01:00 AM EDT on Monday, May 19, 2008

By John Wenzel

The Denver Post

Country-pop duo Kristian Bush and Jennifer Nettles perform at the American Music Awards last year.


AP / Kevork Djansezian

Listening to Kristian Bush talk about his band’s upward trajectory inspires enough convincing, aw-shucks optimism to fill an arena-sized washtub.

And why shouldn’t it? In a music industry pummeled by plunging CD sales and mutating business models, country-pop superstars Sugarland are a relative anomaly, a band that gathers awards and platinum discs by the armload.

“You have to take chances, musically, and you have to take them in your business,” Bush said over the phone from Waikiki, Hawaii, fresh off an early-morning surfing lesson. “Everything we’ve done that was safe didn’t work out.”

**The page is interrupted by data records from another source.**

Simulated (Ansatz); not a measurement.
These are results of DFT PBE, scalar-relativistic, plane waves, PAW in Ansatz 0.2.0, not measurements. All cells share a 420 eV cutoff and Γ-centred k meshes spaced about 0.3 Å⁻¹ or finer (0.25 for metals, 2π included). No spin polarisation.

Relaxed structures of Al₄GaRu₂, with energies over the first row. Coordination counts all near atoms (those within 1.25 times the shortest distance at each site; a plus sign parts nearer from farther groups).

While it’s debatable whether Sugarland’s rock- and pop-leaning songs take any real creative chances, it’s undeniable that they have worked. The chart performance of Sugarland’s two albums, 2004’s Twice the Speed of Life and 2006’s Enjoy the Ride, reads like a how-to manual on radio domination.

That’s especially impressive considering that founding songwriter Kristen Hall hastily left the Atlanta-based act in 2006. Now a duo composed of Bush and golden-voiced singer Jennifer Nettles, Sugarland has continued its ascent by learning from its elders — and employing that experience on its own headlining tour.

“We’ve had some great leadership from people like Kenny (Chesney) and Brooks & Dunn and Brad Paisley,” Bush said. “They’ve shown us that part of what you do is about sitting in your room and writing a song, but another part is standing in front of people and going through that emotion and sharing it with them. Jennifer and I both are interested in the value of an entertainment experience.”

Indeed, Sugarland’s headlining shows have taken cues from unlikely sources to ramp up the energy and spectacle.

Recent shows have seen Bush and Nettles rolling atop the crowd in giant plastic hamster balls, a la indie rockers the Flaming Lips.

“I’m a big Flaming Lips fan and I thought, ‘Why not? Someone’s gotta do it.’ And you figure nobody in country music’s ever seen anything like that.”

The rock quotient also feels higher at recent Sugarland shows, thanks to the composition of Bush and Nettle’s backing band, which includes members of Better Than Ezra, Train and Bush’s former group, Billy Pilgrim.

“There’s no reason that a lot of touring country musicians can’t pick up where Van Halen left off,” Bush said. “It’s just that they don’t want to.”

Bush also pointed to Nashville’s tradition of mentoring as one reason Sugarland has enjoyed Grammy, CMT and CMA award wins — including wresting the CMA Vocal Duo award from Brooks & Dunn in 2007 after that pair’s 14-year domination.

“It’s less torch-passing than a dramatic amount of encouragement. If I ever have a question I can call up Kenny Chesney or Kix Brooks and Ronnie Dunn and they’ll talk to me,” Bush said. “Competition is partly a construct of the awards.”

Genres like R&B also have a tradition of mentoring, and other country artists (including Brooks & Dunn) have employed high-tech spectacle in their stage shows. But Sugarland’s momentum is increasingly self-sustaining, especially as it plans another busy year with a new single this month, an album — Love on the Inside — in July, and its first-ever overseas tour in the fall.